The South Downs Way is a series of zines containing short stories that I’ve been publishing since March 2020. The individual stories combine into longer narratives about the lives of their characters. I released the fourth volume in January 2022, Weird Tales of the South Downs Way, and the fifth (A Foolish Journey) comes out in July.
I always loved the idea of telling a huge story from a set of smaller stories. One of the inspirations for this is Geoff Ryman’s 1998 novel 253 which is made up of the interconnected stories of passengers on a tube train. Another inspiration is comic books, and the way that huge stories might be hinted at in brief references.
The South Downs Way contains a load of different characters who sometimes encounter each other including a tarot reader, a physicist, and a guidebook writer with a broken leg. There are also ghosts, giants, and the Devil himself, who tangles himself in the lives of the people he encounters on the Downs.
For some reason I had the figure of 200 short stories in my head, of which I’ve published 56, with the fifth volume just about to be published. I’m over a quarter of the way through my arbitrary target, and I recently stopped to take stock and see where I am going.
Things have definitely sprawled a bit with the writing I did in 2021. When I counted things up early in 2022, I had sketches for 146 stories and about 23 different booklets. Not all of these will be viable, but I easily have enough material to produce my 200 stories. In fact, it looked as if I might produce something longer than I had planned.
All these stories need to combine with the other pieces to produce a coherent whole. I’ve been doing a lot of work since on shaping and linking the sketches I have – and I’ve already introduced a lot of elements and characters that need resolving. I also decided to make the upcoming zines more clearly themed so they stand more independently.
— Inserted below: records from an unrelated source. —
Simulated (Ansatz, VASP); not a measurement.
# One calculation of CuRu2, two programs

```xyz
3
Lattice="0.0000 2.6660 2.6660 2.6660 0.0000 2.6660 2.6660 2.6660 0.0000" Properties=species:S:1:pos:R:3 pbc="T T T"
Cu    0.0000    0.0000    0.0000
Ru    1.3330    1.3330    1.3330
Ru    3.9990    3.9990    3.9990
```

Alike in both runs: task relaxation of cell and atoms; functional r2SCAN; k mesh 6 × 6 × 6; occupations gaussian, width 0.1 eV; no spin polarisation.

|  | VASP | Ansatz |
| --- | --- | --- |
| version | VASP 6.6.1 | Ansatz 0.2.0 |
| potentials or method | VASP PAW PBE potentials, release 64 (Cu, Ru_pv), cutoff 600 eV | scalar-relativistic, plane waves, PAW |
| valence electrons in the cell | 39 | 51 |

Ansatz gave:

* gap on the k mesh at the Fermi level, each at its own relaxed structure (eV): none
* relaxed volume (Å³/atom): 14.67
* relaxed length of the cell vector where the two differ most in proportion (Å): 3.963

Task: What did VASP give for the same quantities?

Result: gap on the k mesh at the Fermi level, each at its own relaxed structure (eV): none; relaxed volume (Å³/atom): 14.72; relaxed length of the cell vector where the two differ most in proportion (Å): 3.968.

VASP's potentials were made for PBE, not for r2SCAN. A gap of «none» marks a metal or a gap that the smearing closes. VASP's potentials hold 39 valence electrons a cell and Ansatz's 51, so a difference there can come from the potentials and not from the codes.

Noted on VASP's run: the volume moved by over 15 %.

The biggest change to the project since starting was selling issues on etsy. I was excited by the fact people were buying copies, and it got me thinking about how to make the future volumes work better. How do I make the stories easier to sell/promote? (Which is not to say I’m changing anything about how I write, more thinking about how I make what I do as appealing as possible).
This project will continue over some years – I don’t want to focus solely on this. . I’ve got one volume with the printers (A Foolish Journey) and two more nearly finished (Stories of Sussex Folklore and Once Upon a Time in Brighton and Hove) so I can take a more leisurely pace for a time. I’m going to try to get one more volume out this year, with the others coming out every six months after that.